Living in a sober living community can make a big impact on those committed to sobriety, especially if they’ve primarily used substances in social settings in the past. It is important to remember, however, that finding a great sober living community is different from apartment hunting. After all, it is meant to provide more than just housing—it is designed to help those in recovery to maintain their sobriety. If you’re looking to reside in a sober living community, these 6 questions can help you narrow down your options and determine which one is right for you.
1. “What are the costs?”
A sober living community is a supplement to recovery. While living in a sober living home, also known as halfway homes, rent may only be one part of the monthly fees you would have to pay. Utilities and food expenses may or may not be included. Oftentimes, sober living communities also charge fines for violations of house rules, which could be as minor as .25 cents for swearing in the house or as high as loss of rent monies in facilities that have zero tolerance and immediate eviction rules. Collections for birthdays, late fees and drug testing fees can also add up quickly if not included in your monthly budget.
2. “What are the rules?”
The rules of the sober living community are crucial to assisting residents in maintaining sobriety and to helping strangers get along in a family setting. At times, however, the rules can be unexpected and burdensome. For example, having a curfew or scheduled chores can feel unnecessarily prohibitive to an adult who has been living independently for about 20 years. These rules can be found in almost every sober living community as they help both the residents and the stability of the sober living community. Most will have the rules written out and available for you to sign. Read them carefully, understand that they are rules you will have to live with and ask questions about anything that is not clear to you.

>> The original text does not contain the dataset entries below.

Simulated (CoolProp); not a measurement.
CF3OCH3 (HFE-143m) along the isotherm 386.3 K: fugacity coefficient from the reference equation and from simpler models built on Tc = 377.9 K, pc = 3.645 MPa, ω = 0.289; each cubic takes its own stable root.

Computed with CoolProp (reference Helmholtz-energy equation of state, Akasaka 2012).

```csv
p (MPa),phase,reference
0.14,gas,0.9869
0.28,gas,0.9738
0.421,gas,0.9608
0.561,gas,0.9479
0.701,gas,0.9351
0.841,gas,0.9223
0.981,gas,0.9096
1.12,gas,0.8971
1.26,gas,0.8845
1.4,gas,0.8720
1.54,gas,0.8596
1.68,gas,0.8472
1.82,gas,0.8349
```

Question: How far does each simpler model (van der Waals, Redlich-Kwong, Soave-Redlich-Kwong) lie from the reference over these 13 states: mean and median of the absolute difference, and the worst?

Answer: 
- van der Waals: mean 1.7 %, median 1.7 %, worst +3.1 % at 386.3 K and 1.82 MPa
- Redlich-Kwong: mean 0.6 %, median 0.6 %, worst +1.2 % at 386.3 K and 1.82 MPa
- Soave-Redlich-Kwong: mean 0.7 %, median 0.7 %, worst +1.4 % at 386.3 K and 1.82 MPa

3. “What is the average length of stay?”
In most cases, sober living communities are not designed to be long-term housing solutions, but effective homes will have limited turnover. Often, a 90 day commitment is required. If residents are leaving after one or two weeks, it could be a sign that the home is not functioning well due to residents relapsing and leaving or its conditions being difficult for recovering addicts to bear. Knowing the average length of stay also helps you prepare for your next step after the sober living community.
4. “Is the home registered with authorities?”
Depending on jurisdiction in the area, a sober living community may or may not need to be registered with the state or local authorities. This is important because if the sober living community is registered or licensed, it may be possible to obtain information regarding the facility. A state that licenses sober living homes may provide annual inspections. Zoning boards may limit the number of sober living communities and other boarding houses with non-related adults living together within a residential area. If the home is not registered when they are located in an area where they are required to be, the facility could be closed down at any time with little or no notice.
5. “Will my private room always be private and are there any other potential changes I should expect?”
A great situation today may not be so great in another week, especially if drastic changes take place within the home. Often, the most dramatic change would be the addition of other residents. If this means you get a new roommate, then your experience in the sober living community could change significantly. Knowing that such changes are possible and what your options are is good to know up front.
6. “Is there a house manager or equivalent available 24/7 on site?”
One of the primary sources of conflict in a sober living community occurs when residents have disagreements and a neutral party is not present to intervene. Leaving the responsibility of observing and reporting intoxicated residents to other residents can also be a problematic situation. While having a house manager present on the grounds at all times can seem impractical, doing so can, more often than not, help prevent certain issues from escalating.
Sober living communities are not for everyone, but they can be a vital step for some before returning to their regular unsupervised environments. Finding the right match, however, is the key to ensuring a successful sober living experience. Remember to ask many questions and seek advice from a trusted supporter before signing an agreement.